Now, he's retained his spot for the Sheffield Shield outing against the Blues, despite the return of David Hussey and Aaron Finch from international duties. That alone is a win for Handscomb, who earned his first rookie contract with Victoria this year but expected to spend the summer watching the Bushrangers from the sidelines.

"I just want to hold my spot for as long as I can," Handscomb said. "I didn't expect to play a game let alone start the season in the team, so anything from here on in is really a bonus. But my goals have changed and I want to stay in for as long as I can."

To stay in as long as he can is Handscomb's goal not only in the team environment, but in every innings he plays. An opener with the successful St Kilda club in Melbourne's grade competition, Handscomb has learnt the art of batting long from his club captain Graeme Rummans, and the work paid off when he made 233 in last week's second XI game.

"I spoke to Rummo about getting my head right and the mental side of it," Handscomb said. "It's about not really being satisfied with making 70s or 80s, or if you get to a hundred, not being satisfied with just a hundred."

It helped that Handscomb spent the winter playing club cricket in England, where he was also picked for the Leicestershire Second XI and promptly made 117 opening the innings in his first game. But despite holding a British passport - he was born in Australia to English parents - Handscomb's loyalties are firmly with Australia.

And after playing for Australia's Under-19s two years ago, Handscomb's opportunity at state level finally arrived this month, after he scored a century in a 'probables versus possibles' state squad match before the start of the season. When he stepped up on an early-season Gabba pitch Handscomb, who concedes he is "definitely no big fence-clearer", had to rein in his strokeplay even further.

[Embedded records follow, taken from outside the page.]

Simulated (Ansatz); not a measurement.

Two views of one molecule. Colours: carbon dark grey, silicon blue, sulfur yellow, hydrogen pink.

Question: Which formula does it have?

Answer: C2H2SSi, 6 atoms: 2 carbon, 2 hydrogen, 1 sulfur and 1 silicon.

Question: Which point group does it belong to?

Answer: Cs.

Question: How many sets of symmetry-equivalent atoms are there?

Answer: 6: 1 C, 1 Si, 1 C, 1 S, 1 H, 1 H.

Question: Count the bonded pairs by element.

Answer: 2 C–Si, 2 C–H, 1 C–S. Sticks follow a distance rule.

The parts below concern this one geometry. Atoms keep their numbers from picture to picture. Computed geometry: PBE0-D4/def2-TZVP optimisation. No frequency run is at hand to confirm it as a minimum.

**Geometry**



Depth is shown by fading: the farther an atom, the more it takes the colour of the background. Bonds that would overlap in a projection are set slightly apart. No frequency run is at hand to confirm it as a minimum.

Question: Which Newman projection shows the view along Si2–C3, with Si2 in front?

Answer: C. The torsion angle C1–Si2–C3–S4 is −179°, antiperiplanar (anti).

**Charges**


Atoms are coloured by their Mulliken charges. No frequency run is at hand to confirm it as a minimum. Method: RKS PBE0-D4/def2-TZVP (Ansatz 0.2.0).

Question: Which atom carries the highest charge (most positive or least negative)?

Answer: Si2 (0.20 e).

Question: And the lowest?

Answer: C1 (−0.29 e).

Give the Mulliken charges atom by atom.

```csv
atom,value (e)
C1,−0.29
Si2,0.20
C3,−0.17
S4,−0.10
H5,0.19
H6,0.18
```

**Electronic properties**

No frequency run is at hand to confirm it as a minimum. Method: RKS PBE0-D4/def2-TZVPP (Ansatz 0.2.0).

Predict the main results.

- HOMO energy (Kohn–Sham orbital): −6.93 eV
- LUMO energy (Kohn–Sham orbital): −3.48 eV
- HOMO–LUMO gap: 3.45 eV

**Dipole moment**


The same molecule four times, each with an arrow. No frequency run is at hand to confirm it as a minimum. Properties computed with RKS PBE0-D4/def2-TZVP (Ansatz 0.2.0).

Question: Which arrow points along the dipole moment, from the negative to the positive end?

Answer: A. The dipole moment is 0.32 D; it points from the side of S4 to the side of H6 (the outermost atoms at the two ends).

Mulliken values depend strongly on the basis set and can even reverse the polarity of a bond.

"I'd spoken to Shippy [coach Greg Shipperd] beforehand and we'd chatted about how to play on that pitch, what shots to play and what ones not to," he said. "It just turned out that a few of my shots I had to really rein in. It was a conscious effort really to survive and stay in."

He did just that. Now his next task is to stay in the Victorian side when the captain Cameron White returns. Whatever happens, Handscomb is pleased to have made a promising start to his career.

"Cricket is one of those games where it won't take much to go the other way," he said. "Hopefully I can keep it going as long as I can."